Every day, Watch This offers staff recommendations inspired by a new movie coming out that week. This week: Hyde Park On Hudson has us thinking of movies about American presidents.

When Robert Altman made Secret Honor in 1984, he was a filmmaker in exile, a once-powerful iconoclast whose raging indifference to the demands of commerce first banished him to the edges of Hollywood, and then off the studio radar altogether. By the mid-’80s, Altman was teaching film at the University of Michigan, where he filmed Secret Honor, which was largely ignored at the time but has enjoyed a rich afterlife as one of the director’s overlooked masterpieces. So there was a poetic synchronicity in this one-time Hollywood player adapting Donald Freed and Arnold Stone’s one-man play about a president in exile, in this case Richard Nixon, as indelibly played by the great Philip Baker Hall in a career-making role.

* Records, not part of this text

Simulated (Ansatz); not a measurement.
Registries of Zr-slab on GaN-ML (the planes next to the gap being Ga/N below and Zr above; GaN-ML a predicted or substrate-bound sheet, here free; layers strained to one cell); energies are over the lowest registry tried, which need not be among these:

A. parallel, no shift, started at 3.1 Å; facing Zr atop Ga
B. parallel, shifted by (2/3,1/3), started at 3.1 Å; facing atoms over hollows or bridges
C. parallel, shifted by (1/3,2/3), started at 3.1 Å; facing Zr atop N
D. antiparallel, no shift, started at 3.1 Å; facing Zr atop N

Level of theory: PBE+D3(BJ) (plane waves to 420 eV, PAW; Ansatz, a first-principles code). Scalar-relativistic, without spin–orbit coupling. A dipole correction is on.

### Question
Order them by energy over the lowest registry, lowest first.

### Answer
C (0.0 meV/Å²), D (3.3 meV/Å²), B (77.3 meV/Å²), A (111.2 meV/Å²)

Secret Honor takes the form of an alternately rage-filled, self-pitying, paranoid, and ultimately tragic monologue that finds Hall’s Nixon drunkenly recounting his past into a tape recorder—this president had a regrettable weakness for recording devices and committing things to posterity that may not be in his best interest—as he shadowboxes foes real, imagined, and internal. He rages against the moneyed elite that used him, then discarded him when he no longer suited their purposes, all while wallowing in drunken misery. Hall delivers a volcanic performance that gets far beyond the hammy caricature and sweat-soaked public image of the U.S.’ most ridiculed president to the dark, burning core of a shattered man trying to make sense of his life and his public fall from grace. Nixon fascinates and obsesses filmmakers like no president this side of Abraham Lincoln, but no depiction of his life has cut deeper than Altman’s angry yet empathetic exploration of the existential angst that plagued the ultimate bête noire of 1960s counterculture.